1. How many TVs do you have in your home?Used frequently, one:
marxdarx's rather large one, which is hooked up to VCR & PS2 as well as antenna. It's mostly used for movies and game play. Functional, three:
marxdarx's, the one
votania brought with her, which doesn't take broadcast, only VCR input, and gets used when I want to watch a movie in my room (rarely, that is), and then my mini TV, which gets used even less frequently. Nonfunctional, one: very large, wooden case, very broken. Used as a table until we get something better to store Marx's TV on.

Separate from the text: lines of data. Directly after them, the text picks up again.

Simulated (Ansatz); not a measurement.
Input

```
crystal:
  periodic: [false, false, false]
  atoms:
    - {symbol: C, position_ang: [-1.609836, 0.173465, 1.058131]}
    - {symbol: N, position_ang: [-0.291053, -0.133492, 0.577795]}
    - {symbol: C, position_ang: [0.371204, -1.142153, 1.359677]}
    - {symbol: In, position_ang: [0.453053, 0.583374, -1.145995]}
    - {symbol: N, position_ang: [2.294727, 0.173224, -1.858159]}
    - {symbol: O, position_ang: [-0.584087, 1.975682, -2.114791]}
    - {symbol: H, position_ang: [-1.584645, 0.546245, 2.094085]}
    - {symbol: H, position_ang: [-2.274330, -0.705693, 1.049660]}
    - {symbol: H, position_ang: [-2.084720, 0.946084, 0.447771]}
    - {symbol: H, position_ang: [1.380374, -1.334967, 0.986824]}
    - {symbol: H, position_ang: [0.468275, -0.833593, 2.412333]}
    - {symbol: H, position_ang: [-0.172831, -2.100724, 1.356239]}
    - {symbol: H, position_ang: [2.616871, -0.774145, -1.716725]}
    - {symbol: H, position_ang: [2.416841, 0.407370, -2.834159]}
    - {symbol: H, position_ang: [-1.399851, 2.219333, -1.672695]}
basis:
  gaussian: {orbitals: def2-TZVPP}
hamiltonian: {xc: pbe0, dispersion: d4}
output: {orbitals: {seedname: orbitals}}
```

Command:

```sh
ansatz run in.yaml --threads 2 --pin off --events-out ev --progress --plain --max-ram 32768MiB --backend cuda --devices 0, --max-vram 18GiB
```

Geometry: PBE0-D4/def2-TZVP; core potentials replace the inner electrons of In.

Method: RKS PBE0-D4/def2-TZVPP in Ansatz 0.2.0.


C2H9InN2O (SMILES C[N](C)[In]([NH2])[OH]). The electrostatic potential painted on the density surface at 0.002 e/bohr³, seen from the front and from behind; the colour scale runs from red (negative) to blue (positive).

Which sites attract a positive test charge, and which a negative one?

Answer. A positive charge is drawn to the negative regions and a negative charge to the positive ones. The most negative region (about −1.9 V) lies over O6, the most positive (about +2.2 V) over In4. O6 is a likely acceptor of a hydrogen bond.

2. On average, how much TV do you watch in a week?Zero? When someone else turns it on, I will watch it, if I'm interested, but it's a house trueism that the way to get me to leave the room is to turn on a TV.
3. Do you feel that television is bad for young children?Not as strongly as I used to, but I am still an active opponent of the idea that letting a child watch a LOT of TV, especially without supervision and comments from parents about what's going on, is a very bad thing. Votania and I have no problem with letting Nephew watch, say,
The Crow, with us -- while we're pointing out who the bad guys are, and who the good guys are, and why this guy is doing that, and that when this other guy does that thing, it's a Really Bad thing, and why it's kind of OK for Eric Draven to do that, but it's not advisable, really. I disapprove of shows for children that have their bad points with no redeeming moral, cultural, or educational value. I disapprove of children watching shows that have more than 25% of their content requiring disclaimers and "Don't ever do like that guy just did" from me.
4. What TV shows do you absolutely HAVE to watch, and if you miss them, you're heartbroken? Used to be, Dark Angel. *happysigh* Max just kicked ass. And then Original Cindy!!! Whee! Ooh, and Logan...
5. If you had the power to create your own television network, what would your line-up look like? Daytime shows would be all the fun science, informational, teaching, and how-to shows I could run across. Construction, animals, plants, cooking, physics, math, you name it, it's on there. I'd alternate "class" type shows requiring intense brain work if you're following along with them with informative but sit-back-and-relax type shows, such as documentaries. Morning and noon would have news: an early-bird hour of global news, then an hour of local, a half-hour each of national and the highlights of the global, then daytime programming until lunchtime, a half-hour each of national and global news, a weather spot, then more daytime programming.
Two hours of news in the evening, then fun shows.
I'd dig up good classic SF, most likely: Star Trek, B5, Red Dwarf, and run heavy on the British comedies as well. I have a weakness for Seinfeld, Frasier, and Malcolm In The Middle (any show with a theme song by TMBG gets extra points). Some wide-appeal anime.
A late-evening in-depth dissection of some of the most interesting news stories.
Nights would alternate blocks of anime and music videos.
Weekends? Cartoons and movies. Anime, Warner, just goofy, silly, cartoon fun. Slayers! Whee!
The Olympics would get coverage; they'd probably wind up in the daytime shows. I'm toying with the idea of a half-hour spot in evening programming for "Interesting Thing of the Day", to make room for coverage of major things, and to provide a forum for the random thing that the station crews have dug up out of the archives this time.
I dig
chlaal's idea about ten-minute blocks for breaking news. I'd probably shrink it to five, and give details that couldn't be given there in a scrolling text bar at the bottom of the screen while continuing with the regularly scheduled programming. Only the direst of breaking news would pre-empt anything.